Steeplejack
by Charles Scribner’s Sons. 1920. Two vols., 8vo, x+320, and viii+327 pp. Illustrated. $7.50.
. New York: MR. HUNEKER, having seen many men and many cities, having known the joys and sorrows of a journalist, music student and teacher, critic, author, at the age of sixty sets out to relate his experiences. Having read prodigiously, his mind is so full that he associates his own life and thoughts with those of other men more or less famous, and in the course of narration indulges in irrelevant digressions and excursions. Entertaining as these may be, they swell needlessly the volumes, especially as a large number of the pages have appeared in his preceding books.
The chapters in which he describes life, manners, and customs in Philadelphia, his adventures in Paris, and the days and nights of red-pepper journalism in New York are the most valuable. Here he is frank, observing, spontaneous; in putting on the philosophic mask, he might be taken for a poseur by those who did not know him personally. The better chapters are far in the majority. They abound in thumb-nail sketches, in more elaborate descriptions, in epigrams that are not forced, in reflections that disclose his whimsical humanity. Whether he is in the locomotive works or in Bohemian restaurants, in the steerage or listening to the rhapsodies of Villiers de l’Isle Adam; in a newspaperoffice or meeting Huysmans, George Moore, or the heroine of The Tragic Comedians, he is conscious of his own worth. Does he not choose for the motto of his book the line of Walt Whitman: ‘I find no sweeter fat than sticks to my own bones ’ ?

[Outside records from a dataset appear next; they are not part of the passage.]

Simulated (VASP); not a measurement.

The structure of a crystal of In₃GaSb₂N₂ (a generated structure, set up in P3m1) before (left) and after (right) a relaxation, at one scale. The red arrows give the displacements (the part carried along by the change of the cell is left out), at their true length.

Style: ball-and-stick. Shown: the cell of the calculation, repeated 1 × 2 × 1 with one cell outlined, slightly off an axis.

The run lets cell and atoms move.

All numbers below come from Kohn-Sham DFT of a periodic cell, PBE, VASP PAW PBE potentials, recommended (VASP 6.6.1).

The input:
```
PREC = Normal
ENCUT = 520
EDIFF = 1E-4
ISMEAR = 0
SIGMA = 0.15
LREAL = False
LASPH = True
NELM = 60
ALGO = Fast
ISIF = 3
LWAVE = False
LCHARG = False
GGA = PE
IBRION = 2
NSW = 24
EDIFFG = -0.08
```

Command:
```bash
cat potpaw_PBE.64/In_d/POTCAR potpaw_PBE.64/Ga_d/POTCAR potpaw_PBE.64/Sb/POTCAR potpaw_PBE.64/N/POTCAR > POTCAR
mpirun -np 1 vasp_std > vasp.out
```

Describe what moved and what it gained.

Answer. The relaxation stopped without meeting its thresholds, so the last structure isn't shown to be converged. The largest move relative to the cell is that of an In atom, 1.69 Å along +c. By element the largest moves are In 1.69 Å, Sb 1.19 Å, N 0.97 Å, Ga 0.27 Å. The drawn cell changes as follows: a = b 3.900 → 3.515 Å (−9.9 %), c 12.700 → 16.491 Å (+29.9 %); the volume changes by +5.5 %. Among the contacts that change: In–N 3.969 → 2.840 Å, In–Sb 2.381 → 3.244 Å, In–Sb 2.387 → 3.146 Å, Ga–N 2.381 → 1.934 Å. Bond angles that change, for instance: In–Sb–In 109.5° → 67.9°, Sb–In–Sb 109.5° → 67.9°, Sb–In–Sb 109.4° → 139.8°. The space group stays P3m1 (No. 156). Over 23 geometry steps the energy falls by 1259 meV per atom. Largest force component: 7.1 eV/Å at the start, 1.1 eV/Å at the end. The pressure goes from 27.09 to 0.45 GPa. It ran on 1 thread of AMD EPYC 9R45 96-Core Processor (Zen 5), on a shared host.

Thus is he necessarily egotistic. He has not escaped the common failing. He is not ashamed of it; he glories in it; his egotism — would there were a gentler term! — is no more irritating than that of Benvenuto Cellini, Montaigne, Herbert of Cherbury, Mr. Pepys, Casanova, and it is more honest than that of another great autobiographer, Rousseau. Furthermore, Mr. Huneker is not disturbed by mediocrity.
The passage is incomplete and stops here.